A Story for our time; the best laid plans.

My life has hardly gone according to plan. Although I am not sure that I ever made a plan.

 

We didn’t mean to go to sea, we had no choice, it was out of our control. One minute we were at home plodding along, planning and doing, and the next we were set adrift without so much as a paddle to hold onto. How did this happen, well may you ask? I have been asking that since day one, to no avail, this seems to be one of those situations where the sooner we accept it and just get on with it the better for everyone.

I don’t know whether I am good at accepting situations or not. My life has hardly gone according to plan. Although I am not sure that I ever made a plan. Perhaps that is where I went wrong. I don’t think it ever occurred to me to make a plan for my life? I thrive on instructions, if I had been sent instructions to make a life plan in my early twenties, and how to do it, I expect I would have done it.

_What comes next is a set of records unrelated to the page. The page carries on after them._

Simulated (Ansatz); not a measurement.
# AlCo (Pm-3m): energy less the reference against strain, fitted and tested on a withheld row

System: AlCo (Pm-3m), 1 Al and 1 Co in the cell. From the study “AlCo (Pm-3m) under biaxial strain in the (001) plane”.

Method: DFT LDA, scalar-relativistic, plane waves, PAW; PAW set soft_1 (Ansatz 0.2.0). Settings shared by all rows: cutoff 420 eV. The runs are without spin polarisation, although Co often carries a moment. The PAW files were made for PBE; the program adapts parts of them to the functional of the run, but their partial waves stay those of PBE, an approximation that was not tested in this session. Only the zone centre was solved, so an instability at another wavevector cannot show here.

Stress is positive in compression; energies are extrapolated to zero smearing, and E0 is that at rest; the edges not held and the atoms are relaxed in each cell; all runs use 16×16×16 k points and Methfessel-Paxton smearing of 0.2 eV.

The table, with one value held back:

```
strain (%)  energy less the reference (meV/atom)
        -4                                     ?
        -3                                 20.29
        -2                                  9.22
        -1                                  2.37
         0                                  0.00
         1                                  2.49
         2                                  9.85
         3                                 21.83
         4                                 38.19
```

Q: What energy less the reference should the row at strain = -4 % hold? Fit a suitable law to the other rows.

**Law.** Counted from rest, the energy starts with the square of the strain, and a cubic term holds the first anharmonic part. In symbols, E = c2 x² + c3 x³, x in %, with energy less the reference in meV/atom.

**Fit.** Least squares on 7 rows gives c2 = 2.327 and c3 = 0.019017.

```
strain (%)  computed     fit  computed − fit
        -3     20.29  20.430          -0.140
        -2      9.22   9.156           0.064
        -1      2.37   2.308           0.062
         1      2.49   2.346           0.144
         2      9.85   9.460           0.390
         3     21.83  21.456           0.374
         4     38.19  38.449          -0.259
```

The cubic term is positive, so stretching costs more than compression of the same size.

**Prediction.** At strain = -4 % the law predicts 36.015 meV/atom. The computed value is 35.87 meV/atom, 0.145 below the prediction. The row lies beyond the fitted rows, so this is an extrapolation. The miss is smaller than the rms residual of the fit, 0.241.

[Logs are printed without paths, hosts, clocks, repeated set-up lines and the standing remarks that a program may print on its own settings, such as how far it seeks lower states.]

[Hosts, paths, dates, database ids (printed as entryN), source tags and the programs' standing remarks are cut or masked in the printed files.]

A lot of my life has been more of a reaction than a plan. Currently I am of course in reaction to being adrift in a small boat on a big briny ocean, I have to admit now that I haven’t made a plan to deal with this!

I remember being twelve years old, sitting on my bottom bunk bed (I have a lot of bunk bed memories, I loved my bunk beds, to me they were the height of decadence, I used to hang upside-down from them trying to decide which one to sleep in), oh yes sitting on my bottom bunk and thinking ‘There is no way I am going to finish school, go to university and get a job!’ There was no room in this plan for me, for what I wanted to do, to breathe, to play, to explore. It all seemed to be about what other people wanted, their life plans pasted onto my life. I looked ahead at those tender years and all I could see was a sentence to big stink-hood.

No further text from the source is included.